David James Duncan’s first novel, The River Why, met with such enthusiastic praise for its journey of self-discovery that it became a contemporary classic, with readers comparing Duncan to J. D. Salinger, Ken Kesey, and John Irving. In The Brothers K, Duncan amplifies this considerable accomplishment with a tender and powerful story that centers around a Pacific Northwest family in the early 1960s.
The Chance family is wild about baseball and cantankerous about religion. Papa is a gifted but luckless minor-league pitcher whose big-league hopes are fading. Mama is a devout Seventh Day Adventist, constantly in motion to save her wayward sons. When a mill accident crushes Papa’s thumb and Mama’s inexplicable fanaticism threatens to shred what little the family has in common, parents and children find themselves embattled over the ideals represented by baseball and religion.

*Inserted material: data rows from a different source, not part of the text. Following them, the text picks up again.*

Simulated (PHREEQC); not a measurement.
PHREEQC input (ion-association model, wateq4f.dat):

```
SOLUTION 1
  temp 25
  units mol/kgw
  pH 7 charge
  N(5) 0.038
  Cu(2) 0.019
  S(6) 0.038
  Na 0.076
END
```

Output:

It is young Kincaid, the easygoing middle child, who chronicles the humor and spiritual beliefs that alternately sustain and confound this family in a small Washington mill town. And it is through his maturing voice, as his brothers leave town to enter one of the country’s most bewildering decades, that we hear the inescapable tensions wrought from one American generation testing another’s vulnerabilities. Through the Chances, David James Duncan asks sublime questions about life, self-sacrifice, and enduring love in an ever changing world.